2. I was informed by counsel that the issue of liability had been disposed of and that the defendant had agreed to compensate the first plaintiff for 100% of his proven or agreed damages in his personal and representative capacities. The parties had also agreed that the defendant pay an amount of R 24 100.00 in respect of funeral expenses.
3. The issues before me were whether the plaintiff has a claim for loss of support in his personal capacity, and the contingencies to be applied to the respective claims for loss of support.
4. The first plaintiff relied on the evidence of Mr G Whittaker of Algorithm Consultants and Actuaries, and the parties agreed to use this actuarial report as the basis for computing the first plaintiffs claims for loss of support. The parties further agreed that:
4.1.The first plaintiffs claim in his personal capacity, should he be found to have a claim, be calculated on the basis that the first plaintiff received R 500.00 per month from the deceased and would have done so to age 60, (from when he will receive a State pension); and
4.2. That the minor child would have been dependant until the age of 21.
5. The first plaintiff testified that he lived with the deceased as lovers from 2000 until her death in December 2013. They were not married and had one child together. The first plaintiff testified that the deceased commenced working as a domestic worker in 2005. The first plaintiff had piece-jobs until 2013 when he worked at a construction site for six months. He was laid off during September 2013. While employed, he contributed to the house-hold expenses. When the first plaintiff was not earning, the deceased gave him R 500.00 per month, and at the time of her death, the first plaintiff was again receiving R 500.00 per month from the deceased. He was unable to state whether the deceased would have continued to support him had she not passed away in December 2013. This aforesaid evidence was not disputed by the defendant. Presently his brothers and sisters give him money when they can afford to do so. He is 59 years old and had not been able to find any work since. This evidence was disputed and it was contended that the first plaintiff is not indigent. That was the case for the plaintiff.
6. Before considering the contingencies proposed by the parties’ respective counsel, it is necessary to consider whether the first plaintiff has a claim in his personal capacity whatsoever. Curiously, neither counsel referred me to any authority in this regard.

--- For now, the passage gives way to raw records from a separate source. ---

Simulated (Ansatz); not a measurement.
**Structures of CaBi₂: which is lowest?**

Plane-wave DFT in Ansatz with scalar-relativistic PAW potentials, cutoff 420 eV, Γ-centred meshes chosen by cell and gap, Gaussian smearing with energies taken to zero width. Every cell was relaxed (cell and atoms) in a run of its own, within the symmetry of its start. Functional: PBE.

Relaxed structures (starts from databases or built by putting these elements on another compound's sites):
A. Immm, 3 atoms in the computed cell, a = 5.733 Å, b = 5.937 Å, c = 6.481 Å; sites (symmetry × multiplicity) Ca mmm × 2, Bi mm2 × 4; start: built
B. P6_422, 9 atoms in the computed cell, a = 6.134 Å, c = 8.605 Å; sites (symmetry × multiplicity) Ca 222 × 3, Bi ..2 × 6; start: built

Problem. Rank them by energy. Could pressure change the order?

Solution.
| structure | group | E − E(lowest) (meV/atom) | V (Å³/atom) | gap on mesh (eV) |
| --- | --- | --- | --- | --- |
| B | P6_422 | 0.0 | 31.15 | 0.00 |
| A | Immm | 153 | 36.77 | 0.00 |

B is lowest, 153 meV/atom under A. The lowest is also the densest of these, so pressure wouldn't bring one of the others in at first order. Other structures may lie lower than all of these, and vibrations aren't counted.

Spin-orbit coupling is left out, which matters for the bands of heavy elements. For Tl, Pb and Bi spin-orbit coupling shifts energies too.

7. The underlying principle was stated thus in Paixao & Another v Road Accident Fund, 2012 (6) SA 377 (SCA) at paragraph 12: UA claim for
maintenance and loss of support suffered as a result of a breadwinner’s death is recognised at common law as a ‘dependants’ action. The object of the remedy is to place the dependants of the deceased in the same position, as regards maintenance, as they would have been had the deceased not been killed. ... However, only a dependant to whom the deceased, whilst alive, owed a legally enforceable duty to maintain and support may sue in such an action. Put differently, the dependant must have a right which is worthy of the law’s protection to claim such support." (My emphasis).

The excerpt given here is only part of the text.